Rule Parameters

3 views
Skip to first unread message

Rod Adams

unread,
Mar 2, 2005, 12:06:17 AM3/2/05
to Perl6 Language List

Since the line between rules and subs is already blurring significantly,
I want to blur it a little more. I want to write rules which can take
parameters.

Consider that I am parsing HTML (a very frequent occurrence), and wish
to make a Rule that matches a balanced tag from open to close. I want
to use the same code many different times, but for different tags. So I
really want to say something like:

rule baltag (Rule|Str $<tag>) {
\< $<tag> \s* $<options> := (.*?) \>
$<body> := (.*?)
\</ $<tag> \>
}

I could then do:

$buffer ~~ / <baltag title> /;

later on to match any <title> tag in my buffer.

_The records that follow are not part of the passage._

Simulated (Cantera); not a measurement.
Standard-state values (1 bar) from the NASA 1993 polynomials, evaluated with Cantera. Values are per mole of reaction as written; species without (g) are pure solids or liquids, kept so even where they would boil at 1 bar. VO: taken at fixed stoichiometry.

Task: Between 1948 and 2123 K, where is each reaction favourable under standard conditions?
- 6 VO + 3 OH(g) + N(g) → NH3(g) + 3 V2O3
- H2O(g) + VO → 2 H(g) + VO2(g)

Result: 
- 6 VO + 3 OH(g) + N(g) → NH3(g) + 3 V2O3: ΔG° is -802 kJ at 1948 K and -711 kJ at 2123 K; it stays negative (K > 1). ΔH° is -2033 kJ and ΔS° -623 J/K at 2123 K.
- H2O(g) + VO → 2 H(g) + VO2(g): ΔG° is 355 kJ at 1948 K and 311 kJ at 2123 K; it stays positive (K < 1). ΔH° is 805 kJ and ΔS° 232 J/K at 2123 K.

I'm open to alternative syntaxs, this one was just there to illustrate
my point.

-- Rod Adams.


Luke Palmer

unread,
Mar 2, 2005, 12:17:08 AM3/2/05
to Rod Adams, Perl6 Language List
Rod Adams writes:
> Since the line between rules and subs is already blurring significantly,
> I want to blur it a little more. I want to write rules which can take
> parameters.

No no no! That's too powerful.

Wow, skimming through both S5 and A5 and I see no mention of such a
thing. I know we've had it planned for quite a while.

> Consider that I am parsing HTML (a very frequent occurrence), and wish
> to make a Rule that matches a balanced tag from open to close. I want
> to use the same code many different times, but for different tags. So I
> really want to say something like:
>
> rule baltag (Rule|Str $<tag>) {
> \< $<tag> \s* $<options> := (.*?) \>
> $<body> := (.*?)
> \</ $<tag> \>
> }

Replace $<tag> with $tag and you're all set. We may allow putting
$<tag> directly in the parameter list for inclusion in the parse tree.

Luke

Larry Wall

unread,
Mar 2, 2005, 12:32:28 AM3/2/05
to Perl6 Language List
On Tue, Mar 01, 2005 at 11:06:17PM -0600, Rod Adams wrote:
: Since the line between rules and subs is already blurring significantly,
: I want to blur it a little more. I want to write rules which can take
: parameters.

No problem. That's how the arguments to rules like <before foo> are
already passed. If I recall, we originally specified three basic forms:

<foo bar> # bar is pattern
<foo: bar> # bar is string
<foo(bar)> # bar is Perl expression

though the middle one of those is the weakest, since it's equivalent to

<foo('bar')>

For that matter, the first one is just

<foo(/bar/)>

Anyway, these forms are somewhat negotiable yet. In recognition that
these are all methods underneath, I seem to recall switching the most
generic form to

<.foo()>

at some point, but I could be hallucinating. We could certaintly just
get by with

<foo pattern>

and

<.foo(@arguments)>

But I kind of like the sub syntax even if they're really methods underneath.
I dunno...

Of course, one can call them like ordinary methods too, as long as one
supplies an appropriate pattern-matching context invocant. But it's
pretty handy to have that magically supplied for you inside <...>.

Larry

Patrick R. Michaud

unread,
Mar 2, 2005, 10:46:51 AM3/2/05
to Perl6 Language List
On Tue, Mar 01, 2005 at 09:32:28PM -0800, Larry Wall wrote:
> On Tue, Mar 01, 2005 at 11:06:17PM -0600, Rod Adams wrote:
> : Since the line between rules and subs is already blurring significantly,
> : I want to blur it a little more. I want to write rules which can take
> : parameters.
>
> No problem. That's how the arguments to rules like <before foo> are
> already passed. If I recall, we originally specified three basic forms:
> <foo bar> # bar is pattern
> <foo: bar> # bar is string
> <foo(bar)> # bar is Perl expression

Yes, this is written in A05, although it's often hard to spot and
easy to overlook. They're in the large table under "Metacharacter reform":

<name(expr)> # call rule, passing Perl args
{ .name(expr) } # same thing.

<$var(expr)> # call rule indirectly by name
{ .$var(expr) } # same thing.

<name pat> # call rule, passing regex arg
{ .name(/pat/) } # same thing.

# maybe...
<name: text> # call rule, passing string
{ .name(q<text>) } # same thing.

The argument form of subrules is not currently mentioned in S05.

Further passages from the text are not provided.